I have written grant proposals for research projects and successfully obtained funding to conduct research before, without much problem. But in the past couple of years, I’ve experienced my share of rejection. I will admit I wasn’t used to rejection (neither in publishing nor in grant-writing), so being denied funding came as a shock to me. This can be the result of several factors: ever-shrinking budgets for granting agencies, changes in research directions, and an increase in new applicants as well are factors that come to mind. I would like to think it’s not that I’m writing worse grants than I used to!
While I could conduct my research without much additional funding, writing grants is always in my mind. There are a number of things that, while I have outstanding support from my university, I can’t do without external funding. Asking my university to fund a large-scale, multi-site examination of sanitation, wastewater and hygiene conditions in six countries would be a little bit too much. I do need external funds to conduct this kind of project.
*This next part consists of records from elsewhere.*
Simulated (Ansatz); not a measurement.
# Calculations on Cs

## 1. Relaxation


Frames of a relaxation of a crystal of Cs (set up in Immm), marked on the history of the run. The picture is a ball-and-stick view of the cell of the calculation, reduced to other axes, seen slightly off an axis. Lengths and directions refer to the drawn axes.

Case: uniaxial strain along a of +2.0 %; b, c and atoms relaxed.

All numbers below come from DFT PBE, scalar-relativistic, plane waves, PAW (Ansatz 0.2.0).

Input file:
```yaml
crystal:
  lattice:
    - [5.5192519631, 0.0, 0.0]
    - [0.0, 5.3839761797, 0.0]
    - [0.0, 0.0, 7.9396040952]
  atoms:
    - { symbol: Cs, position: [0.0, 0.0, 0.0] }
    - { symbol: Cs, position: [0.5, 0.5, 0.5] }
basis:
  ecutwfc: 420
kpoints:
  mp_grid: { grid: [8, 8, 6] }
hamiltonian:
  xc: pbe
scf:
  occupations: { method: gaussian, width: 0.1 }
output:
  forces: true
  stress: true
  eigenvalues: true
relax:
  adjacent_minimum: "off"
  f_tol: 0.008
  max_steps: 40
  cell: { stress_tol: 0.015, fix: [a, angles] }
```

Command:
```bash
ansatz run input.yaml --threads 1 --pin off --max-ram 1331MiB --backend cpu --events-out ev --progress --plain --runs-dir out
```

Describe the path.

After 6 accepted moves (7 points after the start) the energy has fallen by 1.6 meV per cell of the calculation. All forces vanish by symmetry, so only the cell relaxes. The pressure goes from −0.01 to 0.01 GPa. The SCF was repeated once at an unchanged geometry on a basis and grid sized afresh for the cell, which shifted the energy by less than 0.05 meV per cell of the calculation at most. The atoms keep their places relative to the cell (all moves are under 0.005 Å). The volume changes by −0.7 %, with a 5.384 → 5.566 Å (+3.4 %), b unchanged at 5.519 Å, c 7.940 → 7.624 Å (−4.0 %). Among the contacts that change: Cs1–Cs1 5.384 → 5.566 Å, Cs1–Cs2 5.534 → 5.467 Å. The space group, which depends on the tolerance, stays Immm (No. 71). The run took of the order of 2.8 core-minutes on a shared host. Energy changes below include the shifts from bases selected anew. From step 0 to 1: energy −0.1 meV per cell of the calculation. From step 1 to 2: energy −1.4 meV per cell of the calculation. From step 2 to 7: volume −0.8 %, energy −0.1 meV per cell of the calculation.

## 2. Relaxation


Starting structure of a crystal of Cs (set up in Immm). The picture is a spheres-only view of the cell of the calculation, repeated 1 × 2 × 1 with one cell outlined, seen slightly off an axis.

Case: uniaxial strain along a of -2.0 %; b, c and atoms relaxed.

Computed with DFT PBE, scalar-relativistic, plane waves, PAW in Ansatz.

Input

So when I came across Jorge Cham’s “The Prayer of a Professor” I couldn’t help but laugh, and feel that I relate SO MUCH. I made a colour photocopy and posted it on my office’s door. It’s funny that the professor prays “but mostly, just Grant Me”, as I often feel this way. Not because I feel external pressure from CIDE to write grants and get projects funded (publications are the yardstick I’m measured against, as well as my other scholarly activities – service, teaching, reaching out to the public). But because I really think there are just things we need to search funding for. I consider myself an empirical researcher, so I enjoy going on the field, learning from interviews, participant observation, focus groups. I am delving into field experiments. I’m a comparativist, so I often need to travel to different regions and countries to observe how waste and wastewater are generated and managed. So, the need for funding is always there.
How to deal with eternal grant writing processes (at this point I have 2 grants under review, 4 grants to write and one to revise, all for coordinated projects that are all part-and-parcel of my larger research project) as an early career researcher? I’ve thought about this over the course of this week, and I think the only advice I can offer is: don’t give up.